Specialty dish : Yaki Curry

Kokura’s cool shopping center.

Next in our Japan tour we visited Kokura, city of anime, a snazzy castle, strange pasta-headed statues, and, supposedly, one of the best nighttime harbor views in Japan. This last was not true, at least not in any way we could discern. Yes, it’s a harbor, and yes, it has cool flames from off gassing. But it’s dark and quiet with a very industrial feel. Maybe the locals dig it more than we did.

A claw machine with Neko Atsume cats! Yes, we tried it.
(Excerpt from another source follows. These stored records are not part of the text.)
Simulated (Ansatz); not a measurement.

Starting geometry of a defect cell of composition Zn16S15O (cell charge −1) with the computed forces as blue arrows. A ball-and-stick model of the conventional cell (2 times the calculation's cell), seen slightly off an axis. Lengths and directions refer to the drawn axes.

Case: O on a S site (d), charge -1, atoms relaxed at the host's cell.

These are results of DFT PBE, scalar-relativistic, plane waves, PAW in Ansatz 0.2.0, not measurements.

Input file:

The anime related things were fun. There’s a manga museum and a toy/books/everything-else mega store. There’s statues of anime characters dotting the train station, and statues of figures with pasta for heads on the city bridge.


The castle is a restoration of an older building, and now it houses a museum on how the city was founded and what life was like before. It seems like every castle-turned-museum in Japan has the same theme, but it’s still interesting to see. The moving diorama is pretty unique.


The real draw to Kokura (for us) is actually the tiny seaside town of Mojiko. It’s less than half an hour by local train and it is the home of fried Japanese curry. It also has a charming dock-side promenade and interesting drawings of squid by the station, but the curry is what we came for.


Japanese curry is fairly well known around the world. It’s about as thick as some of the Indian curries, thicker than the south-east asian curries, and it is usually not anywhere near as spicy. It’s very commonly served with breaded fried chicken or pork – katsu kare or cutlet curry.

Kid’s drawings of squid decorate the outside wall of the station.

In Mojiko they have what they call “fried curry” as their regional specialty. A dozen shops near the station – the center of town – serve it, and from what we could tell they all smelled great. We tried two of the restaurants and they were both amazing.


The basic idea of fried curry is to take a small dish, chop up vegetables, meats, and whatever other additions you want, cover it in a deep layer of curry sauce, cover that with cheese, and then broil the whole thing until the ingredients cook and the cheese starts bubbling and crisping.


It’s a great idea. We love the taste of Japanese curry dishes, and this style is right up there with the best of them. It becomes a more varied dish with different flavors and textures mixing and melting together. Sort of like the difference between pasta and lasagna – the same ingredients, but the preparation style changes everything.

You can find recipes for this style of curry online by searching for ‘yaki curry’ or ‘yaki kare’ recipes. This one looks good, but different from what we tried.

If I were to try and recreate what we had that night, I’d go for the vegetarian version. Get together :

2 potatoes
1 eggplant
2 carrots
1 pepper
1 large onion (yellow or white)

Prepare a box of Golden Curry, whichever spicy level you prefer. This is super simple, just follow the instructions on the box. Dice the vegetables and cook them with the curry as the box says.

Take the cooked curry and pour it into a 8×12 ovensafe dish. Some people will put a layer of steamed rice under the vegetables, but ours came with rice on the side, so it’s entirely optional.

Cover the curry with a few oz of shredded mozzarella (and/or cheddar).

Set the oven to broil and put the pan in for five minutes. This will give the cheese a chance to bubble and brown a bit.

Remove from the oven before the cheese starts turning black, let cool for just a minute, then serve frighteningly hot. Our curries came out bubbling and trying to eat them without burning ourselves was part of the experience.

Happy cooking!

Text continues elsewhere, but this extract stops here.